Paying homage to the good old fashioned way off adding things to the cluster, we edit the /etc/ceph/ceph.conf file again to add a section for mds.a
on kroll3.
#
# New version of ceph.conf for BlueFS rollout on Luminous
#j
[global]
fsid = fb3226b4-c5ff-4bf3-92a8-b396980c4b71
cluster = kroll
public network = 192.168.2.0/24
auth cluster required = cephx
auth service required = cephx
auth client required = cephx
mon initial members = mon.a, mon.b, mon.c
mon host = 192.168.2.1:6789, 192.168.2.5:6789, 192.168.2.6:6789
#
# Ceph example conf file suggests 1gb journal but experience shows that it
# should be more like 10gb. The point is moot because BlueFS will not use
# one. Ceph site osd documentation suggests a 5gb journal setting still.
#
osd journal size = 10240
#
# Set replica count to 3 with a minimum of two PGs to be available from OSDs
# to do an initial write
#
osd default size = 3
osd defualt min size = 2
#
# PG is glossed over in the example conf file but looked at in more detail at
# http://docs.ceph.com/en/latest/rados/operations/placement-groups/#choosing-number-of-placement-groups
# The preselection rule of thumb section there suggests pg=128 for 5 osds or
# less, pg=512 for 5-10 osds and pg=1024 for between 10-50 osds
#
# Actually, looking at their example, the author suspects that someone hasn't
# bothered to revisit the 333 number there since Inktank had a different idea
# for settings in the earlier days. Their 3 osd example should only have this
# at 128. kroll will initially have 8 osd servers on three hosts so will use
# 512
#
osd pool default pg num = 512
osd pool default pgp num = 512
#
# It's not documented well on the ceph site, but this is the crushmap setting
# where you can get over the having 3 replicas with only 1 to 2 hosts.

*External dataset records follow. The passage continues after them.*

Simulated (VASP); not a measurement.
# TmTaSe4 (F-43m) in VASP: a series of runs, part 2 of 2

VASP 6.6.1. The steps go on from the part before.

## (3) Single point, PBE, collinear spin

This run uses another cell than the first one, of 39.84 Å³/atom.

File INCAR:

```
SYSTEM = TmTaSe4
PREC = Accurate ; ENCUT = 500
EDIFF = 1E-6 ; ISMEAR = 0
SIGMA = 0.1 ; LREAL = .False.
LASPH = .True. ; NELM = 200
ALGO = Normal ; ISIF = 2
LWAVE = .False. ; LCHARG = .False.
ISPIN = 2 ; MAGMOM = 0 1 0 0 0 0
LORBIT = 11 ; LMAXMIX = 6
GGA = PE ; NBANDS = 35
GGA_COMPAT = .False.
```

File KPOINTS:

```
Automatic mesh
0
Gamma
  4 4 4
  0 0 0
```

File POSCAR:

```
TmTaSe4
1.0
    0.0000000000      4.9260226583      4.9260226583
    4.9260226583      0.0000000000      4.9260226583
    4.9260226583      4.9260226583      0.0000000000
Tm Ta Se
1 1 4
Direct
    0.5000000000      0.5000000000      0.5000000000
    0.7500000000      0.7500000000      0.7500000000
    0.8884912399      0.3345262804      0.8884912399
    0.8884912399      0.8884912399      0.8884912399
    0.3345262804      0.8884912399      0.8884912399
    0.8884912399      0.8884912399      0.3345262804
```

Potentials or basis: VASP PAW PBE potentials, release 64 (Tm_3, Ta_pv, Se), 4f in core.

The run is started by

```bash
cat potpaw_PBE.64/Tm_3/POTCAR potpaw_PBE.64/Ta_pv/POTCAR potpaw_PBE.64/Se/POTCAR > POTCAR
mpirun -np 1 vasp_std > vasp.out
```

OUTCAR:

# Set it to 0 if you have fewer nodes than replicas (ie only 1 osd
# host)
#
# An entry from a random blog author confirms this. Also, this link at
# serverfault shows the pulling of an operational crush map and having up to
# ten different types available in it with anything greater than 2 having
# meaning only for enormous clusters like CERN.
#
# https://serverfault.com/questions/845927/is-ceph-replication-based-on-nodes-or-disks
#
osd crush chooseleaf type = 1
[mds.a]
host = kroll3
It isn't really necessary to push this version of the /etc/ceph/ceph.conf around to the other hosts from kroll3 (mater) because the new mds server will be running on it directly. We may do it later if we create the standy servers or have other tweaks that need to get passed around.
Like the mgr daemons, the mds just needs to have a keyring created for it in /var/lib/ceph/mds/ceph-a which then gets injected into the MON quorum with various access privileges that will be needed by mds.a
. We need to reset ownership of the tree to ceph or else the daemon will run into permission problems when it tries to start and read its /var/lib/ceph/mds/ceph-a/keyring file.
root #
mkdir -p /var/lib/ceph/mds/ceph-a
root #
ceph-authtool --create-keyring /var/lib/ceph/mds/ceph-a/keyring --gen-key -n mds.a
root #
ceph auth add mds.a osd "allow rwx" mds "allow" mon "allow profile mds" -i /var/lib/ceph/mds/ceph-a/keyring
root #
chown -R ceph:ceph /var/lib/ceph/mds
Notice we did ceph auth
there instead of using the ceph-authtool to create a file. The results ended up in the rocksdb databases on the MON quorum now that the cluster is fully functional. We can pull the mds authorizations from the MON quorum as follows to verify it.
root #
ceph auth get mds.a
exported keyring for mds.a [mds.a] key = (redacted key) caps mds = "allow" caps mon = "allow profile mds" caps osd = "allow rwx"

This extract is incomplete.